ZF: In the docufilmyou see that I went to look for new instruments in New Orleans. They are fantastic over there because they make everything play. You can even find things with one cord only that play, with a broom, a milk tin used as a sounding board. People there are incredible and manage to create unique sounds which are difficult to be re-produced if you don’t have the spirit of blues inside you. I have it inside and I often think about where it comes from. I wonder why I have this blues so strong in my heart and remember that when I was a boy and lived in Reggio Emilia, instead of loving mainstream music like everybody else – although I also listened to Nomadi, Equipe 84, Beatles, Rolling stones – I loved Afro-American music by   Otis Reading, Aretha Franklin, Ray Charles which wasn’t that popular and instead more for the elite.

A black student from Memphis and studied at Bologna University but lived next door to me when I was 8-9 years old introduced me to the music of Otis Reading. He played Dock of the bay by Otis and I always wonder how I fell in love with the blues at such a young age. I feel that I have always brought the blues inside with me.

I am from Reggio Emilia and I love my Emilia.

When I was arranging the song Partigiano Reggiano, I loved the word play reminding the cheese Parmigiano Reggiano. In this song I talked about freedom, principles, ideologies. When my song Senza una Donnacame out in Britain, people though that I was saying ‘without Madonna’. Here’s for some misunderstanding!

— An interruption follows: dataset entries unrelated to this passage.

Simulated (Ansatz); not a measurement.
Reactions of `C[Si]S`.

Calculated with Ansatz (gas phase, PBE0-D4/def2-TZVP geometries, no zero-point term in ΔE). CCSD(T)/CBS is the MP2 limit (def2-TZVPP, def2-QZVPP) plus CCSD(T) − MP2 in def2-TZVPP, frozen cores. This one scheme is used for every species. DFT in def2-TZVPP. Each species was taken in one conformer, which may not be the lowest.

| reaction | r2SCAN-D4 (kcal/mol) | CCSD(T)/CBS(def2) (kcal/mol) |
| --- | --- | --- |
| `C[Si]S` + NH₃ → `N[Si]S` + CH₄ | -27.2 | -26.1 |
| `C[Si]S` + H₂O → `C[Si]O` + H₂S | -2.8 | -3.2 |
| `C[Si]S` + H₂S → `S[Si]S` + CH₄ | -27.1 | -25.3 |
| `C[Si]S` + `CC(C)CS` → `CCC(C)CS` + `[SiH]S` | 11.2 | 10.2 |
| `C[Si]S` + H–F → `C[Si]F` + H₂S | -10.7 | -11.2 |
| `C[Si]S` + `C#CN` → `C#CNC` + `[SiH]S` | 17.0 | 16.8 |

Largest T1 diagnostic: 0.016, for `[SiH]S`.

Black cat, for us Italians it brings misfortune, while for African Americans it is the opposite.

There are people in Louisiana who told me that before going out in the morning they put a black cat bone in the pocket for good luck. I am not superstitious but I loved the sound of the work ‘black cat’.


Q: You have collaborated with all the biggest and best music talents and bands in the world including lyrical singers like Pavarotti. Who else would you like to work with? A year ago I interviewed Paul Young, who is a big fan of yours. Will you ever get together again for a revival of Senza Una Donna sometime?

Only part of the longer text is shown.